I noted that your law review article fails to deal with Rogers v. Bellei. Did you ever consider it?  if not, now that it has been brought to your attention, what do you think?  (Of course, what I think is that Rogers v. Bellei is bad law. But it's a case to be dealt with in Ted Cruz's case.)

Rogers is an interesting case.  I didn't write about it in the article because it doesn't have much bearing on the original meaning.  But it raises a question whether there is a problem when Congress conditions  birth citizenship on later actions (which the Court in Rogers said it could do).  Professor Jack Chin (UC Davis Law) has an interesting post at Prawfsblawg also exploring the issue.  I think my answer is that it doesn't matter; the person is a born citizen, but if the subsequent conditions are not fulfilled then the person loses that status and becomes ineligible (just as a person born in the U.S. who renounced U.S. citizenship would not be eligible).

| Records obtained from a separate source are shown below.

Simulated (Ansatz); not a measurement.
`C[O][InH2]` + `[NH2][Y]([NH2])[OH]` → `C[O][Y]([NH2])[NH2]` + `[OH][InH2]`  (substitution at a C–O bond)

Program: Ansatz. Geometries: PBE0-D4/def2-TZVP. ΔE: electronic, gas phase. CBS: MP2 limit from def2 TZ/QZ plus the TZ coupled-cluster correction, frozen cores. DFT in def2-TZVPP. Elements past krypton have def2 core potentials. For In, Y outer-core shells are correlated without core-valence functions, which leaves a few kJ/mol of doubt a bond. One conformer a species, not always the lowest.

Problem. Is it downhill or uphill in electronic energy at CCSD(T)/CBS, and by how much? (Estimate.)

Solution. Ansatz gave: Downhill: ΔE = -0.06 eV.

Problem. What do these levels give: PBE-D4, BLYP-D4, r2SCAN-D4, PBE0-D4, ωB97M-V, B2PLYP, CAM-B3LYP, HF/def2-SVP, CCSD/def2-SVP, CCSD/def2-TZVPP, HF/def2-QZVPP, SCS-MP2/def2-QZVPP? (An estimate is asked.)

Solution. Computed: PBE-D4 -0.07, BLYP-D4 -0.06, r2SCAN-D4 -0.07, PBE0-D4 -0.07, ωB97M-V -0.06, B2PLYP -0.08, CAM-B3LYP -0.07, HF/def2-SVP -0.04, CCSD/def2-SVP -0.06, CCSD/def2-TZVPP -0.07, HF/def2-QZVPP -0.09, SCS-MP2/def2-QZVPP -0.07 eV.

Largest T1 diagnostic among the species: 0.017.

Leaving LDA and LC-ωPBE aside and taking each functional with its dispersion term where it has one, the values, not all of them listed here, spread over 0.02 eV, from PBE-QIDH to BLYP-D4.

From William Rawle (who has given me many helpful comments on this issue in the past as well):

I just finished reading Mr. Natelson's commentary and wanted to add my two cents.  While I agree in general with what he is saying I disagree with his final comment,

"This would explain why the statute provides that the “children . . . shall be considered as natural born”—not that they literally are natural born."

I suspect he is confused by the use of the termed "shall be considered" as the same phrase can be found in the 1790 Act and its meaning can only be "literally are":

"Be it enacted by the Senate and House of Representatives of the United States of America, in Congress assembled, That any Alien being a free white person, who shall have resided within the limits and under the jurisdiction of the United States for the term of two years, may be admitted to become a citizen thereof on application to any common law Court of record in any one of the States wherein he shall have resided for the term of one year at least, and making proof to the satisfaction of such Court  that he is a person of good character, and taking the oath or affirmation prescribed by law to support the Constitution of the United States, which Oath or Affirmation such Court shall administer, and the Clerk of such Court shall record such Application, and the proceedings thereon; and thereupon such person shall be considered as a Citizen of the United States.  And the children of such person so naturalized, dwelling within the United States, being under the age of twenty one years at the time of such naturalization, shall also be considered as citizens of the United States.  And the children of citizens of the United States that may be born beyond Sea, or out of the limits of the United States, shall be considered as natural born Citizens:  Provided, that the right of citizenship shall not descend to persons whose fathers have never been resident in the United States:  Provided also, that no person heretofore proscribed by any States, shall be admitted a citizen as aforesaid, except by an Act of the Legislature of the State in which such person was proscribed."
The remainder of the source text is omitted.